In a bid to assess the Companies Bill and feature policy prescriptions that would enhance the economic freedom of the Nepalese people, the team at Samriddhi Foundation prepared a policy brief on the same. This brief analyzed whether the proposed policies would act as restrictions to entrepreneurship- a precondition for the economic growth. As the Companies Bill, with amendments to the Act, will soon be tabled in the Parliament for discussion, the brief outlined areas that would require further discussion in the review and amendment process. The purpose was to remove clauses from the Bill that would discourage entrepreneurs to undertake risks, impose significant compliance costs and create cynicism regarding the country’s investment climate.
The policy brief identified six regressive clauses that would inflict economic costs, stifle innovation, and result in unintended consequences. These issues were:
- Unreasonable imposition of fines, punishments and appeals
- Duplication in the submission of documents
- Compulsory provision to appoint a liquidator
- Ambiguity in IT related components
- Quasi-judicial role of Office of Company Registrar
- Registration of foreign businesses
In order to garner ownership on the policy prescriptions, Samriddhi organized a Consultative meeting, ‘Review of Companies Bill and the Barriers to Entrepreneurship’ on the 27th of September, 2019. The event was moderated by Semanta Dahal, Managing Partner and Advocate at Abhinawa Law Chambers where sectoral experts engaged on the issues concerning the Bill. The deliberation hosted primary stakeholders – Entrepreneurs, Lawyers, Chartered Accountants, and representatives from Federation of Nepalese Chamber of Commerce (FNCCI), Confederation of Nepalese Industries (CNI), High Court and Office of Company Registrar (OCR).
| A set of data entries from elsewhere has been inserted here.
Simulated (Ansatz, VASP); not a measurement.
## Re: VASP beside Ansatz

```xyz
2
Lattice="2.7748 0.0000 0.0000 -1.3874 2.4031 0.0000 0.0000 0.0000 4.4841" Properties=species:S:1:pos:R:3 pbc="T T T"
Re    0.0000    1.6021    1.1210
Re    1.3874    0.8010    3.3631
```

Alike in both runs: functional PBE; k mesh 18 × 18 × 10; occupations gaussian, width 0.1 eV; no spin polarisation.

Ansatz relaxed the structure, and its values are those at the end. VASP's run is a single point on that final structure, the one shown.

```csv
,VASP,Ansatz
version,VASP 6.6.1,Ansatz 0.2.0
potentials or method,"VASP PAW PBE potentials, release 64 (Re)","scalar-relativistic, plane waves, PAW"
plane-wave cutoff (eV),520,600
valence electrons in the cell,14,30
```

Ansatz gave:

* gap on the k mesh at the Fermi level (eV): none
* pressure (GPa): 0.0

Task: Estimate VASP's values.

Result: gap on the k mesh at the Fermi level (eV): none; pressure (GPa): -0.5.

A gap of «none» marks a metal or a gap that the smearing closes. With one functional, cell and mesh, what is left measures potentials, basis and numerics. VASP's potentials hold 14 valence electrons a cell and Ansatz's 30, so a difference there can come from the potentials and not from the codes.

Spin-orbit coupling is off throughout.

The event was a huge success as it captured valued feedbacks from all the concerned stakeholders. While established businesses shared their experiences as to how they have been penalized unnecessarily for not meeting with the compliances, an aspiring entrepreneur highlighted how India has exempted startups from tax and other compliance provisions. The participants also deliberated over the difficulties that exist for a company that wishes to undergo liquidation.
Similarly, the discussion revolved around instances wherein vague clauses have enabled the bureaucrats to function at their discretion. Participants from the legal community were able to throw light upon the multiple government agencies/officials that practiced rent-seeking by stepping on such clauses.
Moreover, all the participants drew consensus about the need for the Office of Company Registrar (OCR) to embrace digitization, as early as possible. In order to do away with the manual submission of documents and to reduce the compliance cost, a streamlined system is the need of the hour. Furthermore, it was also agreed that if the OCR is able to graduate in terms of implementation of online filing, foreign businesses will not require a branch office to legally conclude transactions.
Therefore, the event was extremely productive as all the parties agreed on the importance of private sector to the economy. If only the raised issues are addressed in the upcoming Parliamentary discussions, the entrepreneurial ecosystem will prosper. The members from the government agencies noted down the clauses that demand amendment and promised to put forth these issues with their respective authorities.